Australia’s largest independent oil and gas company, Woodside Petroleum, has posted a 99% fall in profits for 2015.
Woodside Petroleum put the dramatic decline in profits down to the global fall in oil prices. In 2015, Brent crude prices fell more than 45%.
The company’s net income came to $26 million from $2.41 billion a year earlier.
However, Woodside CEO Peter Coleman said it would be able to withstand the current oil price landscape.
“Woodside, with its low cost of production, is well positioned to withstand this commodity cycle,” he said.
“A strong performance from our operating assets, disciplined financial management and productivity gains reflect our ongoing commitment to delivering value for our shareholders.”
Peter Coleman added that Woodside had maintained strong levels of liquidity and low levels of committed capital expenditure.
Woodside’s Sydney-listed shares finished the day down 7% on the profit report. Over the last 12 months, the company’s shares have shed close to 22%.
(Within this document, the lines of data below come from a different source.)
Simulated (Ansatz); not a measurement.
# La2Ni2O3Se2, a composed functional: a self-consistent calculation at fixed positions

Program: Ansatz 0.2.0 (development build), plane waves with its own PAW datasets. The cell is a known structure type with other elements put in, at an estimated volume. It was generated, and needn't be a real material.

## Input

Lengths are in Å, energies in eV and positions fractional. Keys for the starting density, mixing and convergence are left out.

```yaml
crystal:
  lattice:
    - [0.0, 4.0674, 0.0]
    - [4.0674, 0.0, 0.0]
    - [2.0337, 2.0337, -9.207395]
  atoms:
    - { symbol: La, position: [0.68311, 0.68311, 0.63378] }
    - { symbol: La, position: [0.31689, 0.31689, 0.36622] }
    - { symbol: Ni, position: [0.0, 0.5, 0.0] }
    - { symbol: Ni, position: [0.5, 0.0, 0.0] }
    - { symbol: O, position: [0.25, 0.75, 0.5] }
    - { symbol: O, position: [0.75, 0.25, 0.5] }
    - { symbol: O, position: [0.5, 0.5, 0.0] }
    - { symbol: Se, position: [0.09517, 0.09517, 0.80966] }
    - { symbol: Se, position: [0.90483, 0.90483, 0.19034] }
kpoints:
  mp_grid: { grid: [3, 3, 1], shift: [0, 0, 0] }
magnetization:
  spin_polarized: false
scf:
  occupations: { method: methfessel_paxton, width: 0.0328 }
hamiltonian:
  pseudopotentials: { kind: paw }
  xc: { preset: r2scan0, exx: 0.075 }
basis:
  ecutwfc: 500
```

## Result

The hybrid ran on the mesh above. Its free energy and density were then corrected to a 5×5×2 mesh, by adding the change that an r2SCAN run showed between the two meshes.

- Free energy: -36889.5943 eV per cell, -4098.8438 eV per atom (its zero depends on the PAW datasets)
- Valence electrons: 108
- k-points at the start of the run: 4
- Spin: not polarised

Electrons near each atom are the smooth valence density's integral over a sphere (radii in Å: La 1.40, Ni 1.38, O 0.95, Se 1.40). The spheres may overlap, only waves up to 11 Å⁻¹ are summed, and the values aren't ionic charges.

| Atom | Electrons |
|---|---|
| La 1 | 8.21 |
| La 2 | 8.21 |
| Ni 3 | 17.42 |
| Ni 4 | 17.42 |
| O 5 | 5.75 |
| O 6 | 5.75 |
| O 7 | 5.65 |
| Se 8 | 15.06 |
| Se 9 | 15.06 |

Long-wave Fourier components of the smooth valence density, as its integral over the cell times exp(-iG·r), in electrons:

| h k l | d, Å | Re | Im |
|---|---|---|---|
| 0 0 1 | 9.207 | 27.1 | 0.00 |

The company has a long history of liquefied natural gas (LNG) operations and concentrates much of its domestic production in Western Australia.
Its exploration operations span the Asia Pacific region, Sub-Saharan Africa, the Atlantic margins and Latin America.
Woodside has a Singapore office that supports its trade and shipping activities as well as interests in Canada and Timor-Leste.